On June 5, Konstantin Mashovets, a military observer for the “Information Resistance” group, published an expert analysis on the deployment of a naval group on Azov by the Russian aggressor. The observer states that :at the first stage of the creation and deployment of the so-called “Azov Naval Region”, the Russian command will probably take advantage of the manning capabilities of the Black Sea Fleet and the Caspian Flotilla”.

He points out that the largest ships that can be transferred to the so far virtual “area” will most likely be class ships – “small anti-submarine ship”, “small missile ship” and “patrol ship” that is, regarding to other classification, “corvettes”, and that “large landing ships, frigates, and so on, of course, can operate in the Sea of Azov, but they are unlikely to be there on a permanent basis”.

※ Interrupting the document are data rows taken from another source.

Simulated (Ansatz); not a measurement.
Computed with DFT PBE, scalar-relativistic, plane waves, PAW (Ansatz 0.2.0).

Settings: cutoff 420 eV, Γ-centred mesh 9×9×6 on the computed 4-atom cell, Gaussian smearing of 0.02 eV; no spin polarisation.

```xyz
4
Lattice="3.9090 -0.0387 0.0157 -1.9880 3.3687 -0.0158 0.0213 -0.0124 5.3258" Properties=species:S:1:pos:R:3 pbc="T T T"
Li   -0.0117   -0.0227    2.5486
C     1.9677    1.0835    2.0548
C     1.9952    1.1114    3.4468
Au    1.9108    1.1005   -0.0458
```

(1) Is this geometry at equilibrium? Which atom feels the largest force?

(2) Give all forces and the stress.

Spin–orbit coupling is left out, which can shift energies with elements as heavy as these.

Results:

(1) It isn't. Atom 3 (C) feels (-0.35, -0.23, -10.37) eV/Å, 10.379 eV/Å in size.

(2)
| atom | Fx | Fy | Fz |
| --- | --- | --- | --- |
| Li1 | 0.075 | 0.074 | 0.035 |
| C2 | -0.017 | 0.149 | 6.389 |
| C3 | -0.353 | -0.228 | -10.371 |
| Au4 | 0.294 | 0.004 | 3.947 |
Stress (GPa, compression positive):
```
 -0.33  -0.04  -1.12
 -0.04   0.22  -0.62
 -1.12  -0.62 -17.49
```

The expert points out that “there are few convenient base points for them – they can be counted on the fingers of one hand, and all of them can be … in the “threatened zone””. At the same time, Mashovets adds, there are “sparsely” ships of the “corvette” class, of which the aggressor in the Black Sea Fleet has up to 20 units, and they are all “loaded with specific “work” within the framework of” Russian naval aggression in the Black Sea.

Speaking about the Russia’s Caspian Flotilla, the expert points out that “from the Caspian in the general dimension, the Russians can drag another 10 corvette-class ships through the Volga-Don Canal” to the Sea of Azov, but “now the situation in the Caspian is not so simple … to take it like that the entire combat core of the Caspian flotilla, spitting on the whole complexity of the “military-political situation” there, will be transferred to Azov”.

Therefore, the expert predicts that in addition to the three “Caspian” artillery boats of the “Shmel” (“Bumblebee”) project that the aggressor has in Temryuk, the Russian Federation can transfer to the Sea of Azov “a maximum of 3-4 ships of the corvette class” and that “Russians can lock 1-2 large landing ships in Sea of Azov on a permanent basis for “coastal” navigation for military purposes”.